The transport system in the impoverished township of Mdantsane is set to undergo an overhaul as the Mdantsane Urban Renewal Programme gets underway.

Some 100 000 residents commute from the township to their workplaces in the centre of East London daily - 50 000 by taxi, 28 000 by bus and 22 000 by rail.

Various options were being investigated in order to upgrade the township's transport system, said the coordinator of the Mdantsane Urban Renewal Programme, Councillor Sizwe Dikimolo, who recently returned from a fact-finding tour to Brazil. The councillor visited the city of Curitiba, which "is recognised as a world leader in the provision of urban transport".

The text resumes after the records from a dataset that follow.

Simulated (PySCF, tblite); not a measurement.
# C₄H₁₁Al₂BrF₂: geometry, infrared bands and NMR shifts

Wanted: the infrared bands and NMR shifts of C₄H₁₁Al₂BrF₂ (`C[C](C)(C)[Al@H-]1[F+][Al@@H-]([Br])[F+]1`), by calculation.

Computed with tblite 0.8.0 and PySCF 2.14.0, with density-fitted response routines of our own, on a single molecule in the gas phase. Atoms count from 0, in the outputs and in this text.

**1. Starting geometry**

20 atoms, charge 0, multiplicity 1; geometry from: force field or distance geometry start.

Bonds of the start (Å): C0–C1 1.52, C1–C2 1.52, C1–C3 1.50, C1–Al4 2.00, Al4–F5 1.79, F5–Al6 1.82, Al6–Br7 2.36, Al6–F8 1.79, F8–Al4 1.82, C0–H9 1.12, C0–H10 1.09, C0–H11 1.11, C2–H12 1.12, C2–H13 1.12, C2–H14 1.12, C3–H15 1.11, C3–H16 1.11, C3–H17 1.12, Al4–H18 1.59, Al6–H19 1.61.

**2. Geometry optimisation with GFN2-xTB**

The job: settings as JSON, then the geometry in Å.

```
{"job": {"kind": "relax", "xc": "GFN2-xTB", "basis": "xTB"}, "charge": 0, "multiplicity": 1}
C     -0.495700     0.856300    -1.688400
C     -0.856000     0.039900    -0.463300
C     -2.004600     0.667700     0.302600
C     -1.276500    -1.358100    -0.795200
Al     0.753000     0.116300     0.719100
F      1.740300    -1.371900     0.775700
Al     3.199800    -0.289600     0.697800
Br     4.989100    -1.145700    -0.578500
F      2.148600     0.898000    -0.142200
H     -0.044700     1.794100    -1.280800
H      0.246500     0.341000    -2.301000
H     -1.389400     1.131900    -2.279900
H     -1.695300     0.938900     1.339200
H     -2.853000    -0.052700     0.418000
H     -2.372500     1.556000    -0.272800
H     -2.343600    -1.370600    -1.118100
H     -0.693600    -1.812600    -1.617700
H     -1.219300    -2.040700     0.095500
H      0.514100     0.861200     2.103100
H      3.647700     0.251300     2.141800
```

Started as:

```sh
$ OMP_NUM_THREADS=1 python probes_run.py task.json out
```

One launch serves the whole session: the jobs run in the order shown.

"The expertise I received in Brazil will enable the Mdantsane Urban Renewal team to come up with a strategy to improve our public transport system," said Dikimolo.

The Mdantsane Urban Renewal Programme is a R1-billion project aimed at changing the face of the impoverished township by supplying water and electricity to those not on the supply grids; upgrading old or obsolete pipe and cabling systems; and improving the township's roads and transport infrastructure.

Although the two cities were very different, the Curitiba experience "has significant lessons for the Mdantsane Urban Renewal Programme", the councillor said.

In Curitiba, buses were the primary mode of transport, with rail and taxis in a secondary, complimentary, role. Some 30 000 buses transported seven million people daily, with a bus available to commuters every two minutes. To ease congestion dedicated lanes were allocated to buses.

"Commuters can transfer between buses and trains, using the same ticket," Councillor Dikimolo said. Pensioners and unemployed people travelled for free provided they registered their status and could provide proof. Scholars were subsidised, the councillor added.

"I was impressed with how the Curitiba transport structure was organised," said Dikimolo.

Although the primary transport providers in Mdantsane were taxis, supported by rail and buses, Dikimolo said he believed a similar structure to that in Curitiba could be used to improve the urban transportation in Mdantsane.

Many of the township's residents had problems with the current situation of public transport to the city, said the councillor. These included congested carriages on the trains, the cost of transport and no school buses running between the city and Mdantsane. "The Mdantsane Urban Renewal Programme needs to address these problems," he said.

"For Mdantsane to be up there with the best residential areas in the country, the transport system needs to be revamped," the councillor said.